Architecture and cuisine may seem like pleasures with very little in common, as they are quite distinct art forms, but if you know where to go, you’ll often find they coincide. Have you ever dreamt of dining in a wonderful historical setting? Doesn’t a good meal taste better after a morning exploring awesome places? The Romanesque art route in Catalonia combines perfectly with culinary desires and the pleasures of the dining table. Churches, castles and monasteries are found the length and breadth of Catalonia, which, among other things, is a land with a long culinary history where any gourmet who so desires can come to eat, drink and enjoy themselves. Do you want to visit historical monuments or satisfy your palate? Both are possible if you take our advice.

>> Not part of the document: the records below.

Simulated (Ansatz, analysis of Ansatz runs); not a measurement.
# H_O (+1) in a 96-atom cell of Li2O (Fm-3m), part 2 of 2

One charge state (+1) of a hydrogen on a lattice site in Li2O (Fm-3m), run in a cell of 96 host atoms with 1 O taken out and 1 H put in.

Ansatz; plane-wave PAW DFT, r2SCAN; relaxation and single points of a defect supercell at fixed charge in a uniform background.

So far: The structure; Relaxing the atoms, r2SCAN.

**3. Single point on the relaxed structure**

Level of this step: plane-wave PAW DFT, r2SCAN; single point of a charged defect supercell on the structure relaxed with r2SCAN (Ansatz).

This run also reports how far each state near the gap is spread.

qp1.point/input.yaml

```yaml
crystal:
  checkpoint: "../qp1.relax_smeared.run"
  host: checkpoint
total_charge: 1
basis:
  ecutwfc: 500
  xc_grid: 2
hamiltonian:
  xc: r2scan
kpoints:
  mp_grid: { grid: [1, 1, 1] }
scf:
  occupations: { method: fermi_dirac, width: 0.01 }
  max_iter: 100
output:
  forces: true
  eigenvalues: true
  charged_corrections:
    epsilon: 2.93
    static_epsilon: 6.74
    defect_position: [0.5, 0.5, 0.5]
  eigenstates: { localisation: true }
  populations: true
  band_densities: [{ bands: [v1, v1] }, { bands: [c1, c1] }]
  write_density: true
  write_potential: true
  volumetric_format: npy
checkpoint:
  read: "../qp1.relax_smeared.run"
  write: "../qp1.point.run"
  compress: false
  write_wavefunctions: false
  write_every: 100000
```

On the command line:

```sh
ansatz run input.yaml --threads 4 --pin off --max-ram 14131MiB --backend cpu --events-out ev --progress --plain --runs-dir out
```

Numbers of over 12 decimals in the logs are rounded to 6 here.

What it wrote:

The north of the province of Barcelona and the westernmost area of Girona is a splendid place to enjoy the best charcuterie. The local specialty is ‘fuet’, a dried pork sausage made with a traditional recipe and top quality ingredients. You can try it while
exploring the Romanesque heritage, as the Museu Episcopal de Vic—which has an interesting collection of medieval paintings—offers a route that also takes in the Casa Riera Ordeix, an artisanal charcuterie company that makes the famous ‘llonganissa de Vic’. A good opportunity to find out about the production process and to try this prized traditional delicacy.
Catalonia is a paradise for mycologists, or mushroom specialists, and in particular those who know the difference between which ones are safe to eat and which are inedible, and how to make them into spectacular delicacies. When the rains fall, the forest areas abound in mushrooms, and no region has more variety than Berguedà. You can eat the mushrooms by themselves—with mouthwatering sauces—or use them to garnish game dishes, and they are certainly as varied as the churches in the area—from Santa Maria de la Baells to La Trinitat de la Tor—, boasting over 70 medieval buildings that mark out one the most spectacular Catalan Romanesque art routes.
There are several foods that are typical of Catalonia—charcuterie and mushrooms among them as we have seen—, but one of the most distinctive are the ‘caragols’ or escargots. Prepared properly, escargots is a delicious delicacy and fun to eat, and is particularly notable in the city of Lleida and its surroundings. If you decide to make Lleida your base of operations for exploring the northern regions of Pallars Jussà and Vall d’Aran, set aside at least a lunch or dinner to eat escargots, served here with sauce and roasted, a recipe known as ‘caragols a la llauna’.
The best Catalan Romanesque art is in the north, almost where the highest peaks of the Pyrenees begin to rise up: in Vall d’Aran, Cerdanya and the regions of Girona bordering France. We’ve already recommended these routes, which pass through towns such as Viella or Besalú, but they also boast a wide-ranging and appetizing local cuisine based on meat and mountain livestock, which feed on the green meadows in the area. If you want to try the best veal cuts or the ‘trinxat de la Cerdanya’—a dish of shredded potato and cabbage with pieces of bacon—, to say nothing of the ‘olla aranesa’—a meat and vegetable stew—, the north is your place.
As well as traditional cuisine, Catalonia has several of the most prestigious creative cuisine restaurants in the world, and if you organize your route with care and, above all, time—some have waiting lists of several months—, you can combine your visit to the historic center of Girona and its cathedral with dinner at El Celler de Can Roca, or the Romanesque art route in Barcelona and a tasting menu in restaurants with chefs as renowned as Albert Adrià (Tickets), Jordi Artal (Cinc Sentits), Romain Fornell (Caelis) or Jordi Cruz (ABaC). Medieval art and culinary modernity go hand in hand.